[Mailman-Developers] encoding the subject line..

Barry A. Warsaw barry@python.org
Thu, 17 Oct 2002 12:41:10 -0400


>>>>> "TK" == Tokio Kikuchi <tkikuchi@is.kochi-u.ac.jp> writes:

    >> Barry, why is mailman encoding the subject line when it doesn't
    >> have to?
    >> Why? because the recipient prefers it.  The member has set his
    >> preferred language as non-english.

    TK> Some time ago, in CookHeader.py, english is determined to use
    TK> 'iso-8859-1' because many like to use 8bit character in
    TK> us-ascii declared mail.

But that's only because Header already tries us-ascii first, so it
wouldn't make sense to include us-ascii twice in the "try to find the
best charset" loop.

    TK> Again, I think email module should be revised.
    TK> I had a little experiment

    TK> in ~/pythonlib (email version is 2.4.3)

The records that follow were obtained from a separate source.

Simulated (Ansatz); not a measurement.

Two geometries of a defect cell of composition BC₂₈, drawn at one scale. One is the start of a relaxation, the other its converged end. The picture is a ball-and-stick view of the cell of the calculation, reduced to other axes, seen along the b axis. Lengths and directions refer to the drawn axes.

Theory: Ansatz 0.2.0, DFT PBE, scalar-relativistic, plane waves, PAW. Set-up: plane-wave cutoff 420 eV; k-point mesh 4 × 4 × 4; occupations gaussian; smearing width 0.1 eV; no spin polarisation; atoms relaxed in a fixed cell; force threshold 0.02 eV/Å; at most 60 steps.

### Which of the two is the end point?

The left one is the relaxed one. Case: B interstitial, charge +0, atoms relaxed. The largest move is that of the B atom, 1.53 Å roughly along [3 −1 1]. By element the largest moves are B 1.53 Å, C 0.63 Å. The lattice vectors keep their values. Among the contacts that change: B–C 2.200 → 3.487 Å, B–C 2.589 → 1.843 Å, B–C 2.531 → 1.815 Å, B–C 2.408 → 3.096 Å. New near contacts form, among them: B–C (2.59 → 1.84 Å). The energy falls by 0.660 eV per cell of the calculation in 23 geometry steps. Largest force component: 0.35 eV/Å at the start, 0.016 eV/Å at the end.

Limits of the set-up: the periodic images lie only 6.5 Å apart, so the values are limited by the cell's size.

    TK> Python 2.1.3 (#1, Sep 19 2002, 17:00:05) [GCC 2.95.2 19991024
    TK> (release)] on freebsd4 Type "copyright", "credits" or
    TK> "license" for more information.
    >> from email.Header import Header a =
    >> Header('abc','iso-8859-1',70,'Subject') print a
    TK> =?iso-8859-1?q?abc?=
    >>

    TK> Or, is this version problem? I'm using python 2.1.3 (for
    TK> Zope's sake).

No, but you're not exactly reproducing what CookHeader.py does!  In
our case, the first argument will always be a unicode string, in which
case the charset argument is just a hint.  So this is closer to what
we really do:

>>> h = Header(u'abc', 'iso-8859-1', 70, 'Subject')
>>> print h
abc

See, no encoding!

Now, I just realized that I think we're not doing the string ->
unicode conversion correctly, in CookHeaders.py, prefix_subject().  So
I'll check in a fix for that, but for me, it makes no difference for
reproducing Chuq's problem.

-Barry